Take it from Khalil Mack, Bears nose tackle Eddie Goldman was dominant against the Broncos last week. 

“I don’t know how many tackles he had, but it should have been quite a few,” Mack said because he was everywhere on the field. 

For the record, Goldman had a grand total of three — one solo. It’s yet another example of how Goldman’s contributions just can’t be accurately quantified. Even as he continues to play at a Pro Bowl level, you have to be an All-22 geek to appreciate it. 

The Bears tried to rectify that this week by awarding Goldman the first “Sweep the Sheds” award — given to a player who makes an unheralded contribution. The Bears might as well call it the -Eddie Goldman Award because if it’s given to the player who makes the biggest contribution with the least recognition, he’ll win it just about every week. 

The unassuming Goldman has the perfect temperament to play that relatively thankless role.

“I don’t get frustrated [at the lack of recognition]; it’s kind of like my job,” Goldman, 25, said. “I mean, if you sign up to play nose tackle, you gotta know it comes with the job.” 

With all due respect to the “Sweep the Sheds” award, Goldman has all the accolades he needs in the form of respect from his teammates and coaches. 

“He does his job; he’s one of the best at it,” Mack said. “Eddie does the dirty work, and he makes his plays, and he doesn’t seek anything. You know what he does and his impact on the game. A lot of people don’t really understand the game from that point of view. But he’s one of the best.” 

It was with a touch of irony that one of the few times Goldman was noticed last week was for a roughing-the-passer penalty when he hit Broncos quarterback Joe Flacco on a first-and-20 pass rush in the fourth quarter. It looked like a textbook pressure. Goldman even avoided putting his full weight on Flacco as Flacco went down. 

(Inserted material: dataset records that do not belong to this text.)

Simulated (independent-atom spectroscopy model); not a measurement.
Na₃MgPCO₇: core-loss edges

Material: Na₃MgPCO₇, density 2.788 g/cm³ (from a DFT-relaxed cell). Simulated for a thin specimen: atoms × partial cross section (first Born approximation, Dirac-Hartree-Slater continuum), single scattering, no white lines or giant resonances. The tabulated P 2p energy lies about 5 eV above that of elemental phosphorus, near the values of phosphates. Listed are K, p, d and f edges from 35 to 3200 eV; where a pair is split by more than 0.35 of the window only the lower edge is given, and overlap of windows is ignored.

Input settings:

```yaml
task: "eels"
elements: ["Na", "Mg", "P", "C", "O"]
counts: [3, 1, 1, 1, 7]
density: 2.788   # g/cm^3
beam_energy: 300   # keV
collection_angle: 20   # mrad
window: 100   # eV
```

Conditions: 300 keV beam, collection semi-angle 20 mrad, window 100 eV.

“It’s really difficult [to take that call] — especially because we got 15 yards,” Goldman said.

Goldman was not fined for the play — tacit acknowledgment by the NFL that it was a bogus call. But what’s done is done.

“That’s the way it goes,” Goldman said.

That Goldman can play as aggressively and physically as he does without overdoing it emotionally is a big key to his success. But he’s at least a little stoked to return to his hometown of Washington for the Monday night game against the Redskins.

“It means a lot,” he said. “I get to play [at] FedExField like I always wanted to.” 

But it will be a typically modest personal event. He said a group of about 10 family members and friends will be there. And he likely won’t be hitting any of his old haunts for big meals. 

“Probably room service,” he said.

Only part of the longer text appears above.